The United States of Asian America

A visual landscape of Asian American cultural influences in mainstream America.

August 1, 2008

What is the New Asian American Story? And where are the new pockets of influences coming from?

In California, Asian American-owned companies have transformed the economic landscape and are emblematic of a new breed of Asians on the move: highly educated and savvy entrepreneurs who have created multimillion-dollar businesses. Asian American investments have also kept the economy buoyant in many other parts of America. But it's the Tibetans in Colorado and Laotians in Louisiana that are making a splash.

This visual mapping explores the cultural landscape of Asian American settlement and communities across the United States, focusing on patterns since the late 1990s and how they propagate new influences in mainstream American culture.

Within the context of this article, Asian Americans are defined as ethnic groups from East Asia, Southeast Asia and the Indian subcontinent.

1. INDONESIAN ACADEMIA * *

Many of the more than 53,000 Indonesians in the United States immigrated to attend colleges or graduate schools. Approximately 80 percent of Indonesian students are male, and half are between the ages of 31 and 35. Over half worked as professionals for several years after aquiring undergraduate degrees in Indonesia.

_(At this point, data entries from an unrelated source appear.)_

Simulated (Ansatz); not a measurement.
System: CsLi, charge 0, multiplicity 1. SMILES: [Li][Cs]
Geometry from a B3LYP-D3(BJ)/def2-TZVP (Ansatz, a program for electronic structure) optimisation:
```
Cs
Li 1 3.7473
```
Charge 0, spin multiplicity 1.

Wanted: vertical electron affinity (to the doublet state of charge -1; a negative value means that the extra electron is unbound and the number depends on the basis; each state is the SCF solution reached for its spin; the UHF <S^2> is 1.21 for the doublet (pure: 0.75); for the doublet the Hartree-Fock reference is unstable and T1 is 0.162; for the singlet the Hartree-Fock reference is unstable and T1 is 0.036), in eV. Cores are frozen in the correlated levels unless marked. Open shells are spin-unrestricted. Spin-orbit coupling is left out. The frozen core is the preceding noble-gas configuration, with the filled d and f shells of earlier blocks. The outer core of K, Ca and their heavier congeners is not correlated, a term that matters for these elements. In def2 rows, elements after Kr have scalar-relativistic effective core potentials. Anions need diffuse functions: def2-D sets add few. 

The majority reside in large cities such as Los Angeles, San Francisco, Houston, New York and Chicago. An estimated 13,000 to 15,000 live in the San Francisco Bay Area, most of Indonesian Chinese descent.

Movement : Evolving

2. BANGKOK TWIN CITY *

Los Angeles has the largest Thai population outside of Thailand and the world's first Thai Town; about 70 percent of all Thai Americans live there. Is it just a coincidence that Bangkok in Thai is known as Krung Thep (which roughly translates to "City of Angels")?

Other cities with sizable Thai populations include Chicago, Houston, and Philadelphia.

Movement : Mature

3. TIBETAN CLUSTER SITES * *

As part of a US Immigration and Naturalization Service resettlement project, the first group of 1,000 Tibetans arrived in 1992 and settled in six pilot cluster sites: San Francisco; Minneapolis; New York City; Ithaca, NY; Madison, WI; and Amherst, MA.

These Tibetans then began moving to 22 other cluster sites, located primarily in the Northeast, Great Lakes and lntermountain West. Other communities include Austin, TX, and Charlottesville, VA. Colorado has one of the highest concentrations of Tibetans in North America. There are now more than 10,000 Tibetans and 30 Tibetan community associations in the United States.

Movement : Fresh

4. GULF COAST VIETNAMESE * *

After California, Texas has the second largest Vietnamese population in the United States, accounting for one out of every four foreign-born Asian in the state.

New waves of Vietnamese Americans migrated to Texas due to job availability and the existing ethnic communities in Dallas and Houston. Shrimping has became a specialty for Vietnamese Americans along the Gulf Coast.

Movement : Mature

5. SOUTHERN MIGRATION * *

The growth of other Southeast Asian communities outside New Orleans emerged because of new job opportunities produced by the Louisiana oil boom and by federal funding for job training.

Laotians began moving to Iberia Parish in southwestern Louisiana, learning about these jobs from Vietnamese contacts. Laotian women found work in the textile and oil industry at factories in St. Martinville, just north of New Iberia. Kinship networks directed the flow of secondary migration, and new Laotian arrivals settled in New Iberia's ethnic neighborhoods.

Movement : Evolving

6. INDOCHINA BAYOU *

Vietnamese, Cambodians and Laotians flocked to Alabama in the late 1980s for the warm climate and jobs in the shrimp and crab business that were being abandoned by white and black workers.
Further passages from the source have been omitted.